Chuck Berry – Chuck
“In my day and time my music was considered superb, I wrote a song about a poor kid raised down in New Orleans.” With that Check Berry’s begins his final journey, one of storytelling and guitar breaks. Had such a remembrance come from anyone else, the modesty and abridgment may be excusable. But from Chuck Berry, without whom none of us would be here…I mean RIGHT HERE, such a glossing over is almost a laugh.
Chuck, Berry’s first new album since 1979 was not scheduled to be Berry’s posthumous but his March death at 90 preceded its release date. What a wonderful way for the true architect of rock ‘n’ roll to say goodbye. Both his guitar and stories still ring true and with the opening line on “Wonderful Woman” – “Oh well look-a-here now this just makes my day/ There’s a wonderful woman she just walked by my way” – we are off. Berry’s voice is strong and clear and his lyrics articulate and direct. For over 60 years Berry has only ever delivered clear vocals and a guitar that rings freedom from coast to coast. Oh, and that Gibson guitar…everyone has to learn their “Chuck Berry licks” but when he kicks off “Big Boys” with his signature riff…it is unmistakable.

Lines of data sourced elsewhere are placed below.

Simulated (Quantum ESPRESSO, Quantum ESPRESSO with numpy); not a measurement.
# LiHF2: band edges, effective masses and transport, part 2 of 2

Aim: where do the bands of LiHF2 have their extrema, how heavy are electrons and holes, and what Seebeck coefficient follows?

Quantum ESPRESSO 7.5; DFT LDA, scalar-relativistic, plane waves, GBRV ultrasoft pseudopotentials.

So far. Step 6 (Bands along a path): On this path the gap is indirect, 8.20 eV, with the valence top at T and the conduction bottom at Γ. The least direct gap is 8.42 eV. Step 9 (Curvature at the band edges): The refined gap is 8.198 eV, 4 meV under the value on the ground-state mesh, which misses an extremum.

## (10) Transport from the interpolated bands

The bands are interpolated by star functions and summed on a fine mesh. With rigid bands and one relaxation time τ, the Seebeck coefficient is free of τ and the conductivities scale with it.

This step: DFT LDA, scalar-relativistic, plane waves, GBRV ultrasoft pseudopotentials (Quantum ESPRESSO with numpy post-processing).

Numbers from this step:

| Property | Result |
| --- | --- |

Chuck was a long time coming, with some songs written in the ’80s. This is not the first time Berry has utilized family members on his records, but after such a long recording hiatus, time allowed for his son, daughter and grandson to join him in the studio. Other guests include Guy Clark Jr. and Tom Morello. It may seem unnecessary for Berry to have another guitarist on a record but the guests seem to work, and if Berry invites you to jam, you jam. Most songs have the traditional I-IV-V chord structure, including “Lady B. Goode,” part two of the song about the poor New Orleans kid mentioned earlier, but “3/4 Time (Enchiladas),” recorded live, is a delightful waltz rhyming “enchilada” and “Eldorado.” “Jamaica Moon” seems to be a sequel to 1956’s “Havana Moon.” The most striking tune is “Dutchman” with overdubbed vocals and an odd chord structure. This story of stranger in a bar, who turns out to be Berry, is a great yarn accompanied by double stopped guitar chords. Not known to do the same in concert, Berry surrounds himself with quality players, most of whom are from the St. Louis bar where he had a standing monthly residency for almost 18 years. They know the material but most importantly they know the man, the player.
Chuck is a rock ‘n’ roll record. What else could it possibly be? The CD booklet includes an informative essay, handwritten lyrics, personal photos and other ephemera from Berry and his family. Berry was the greatest rock ‘n’ roller of all time. During his 90 years he made some missteps but his final stride is a perfect and a wonderful way for Rock ‘n’ Roll to exit the stage.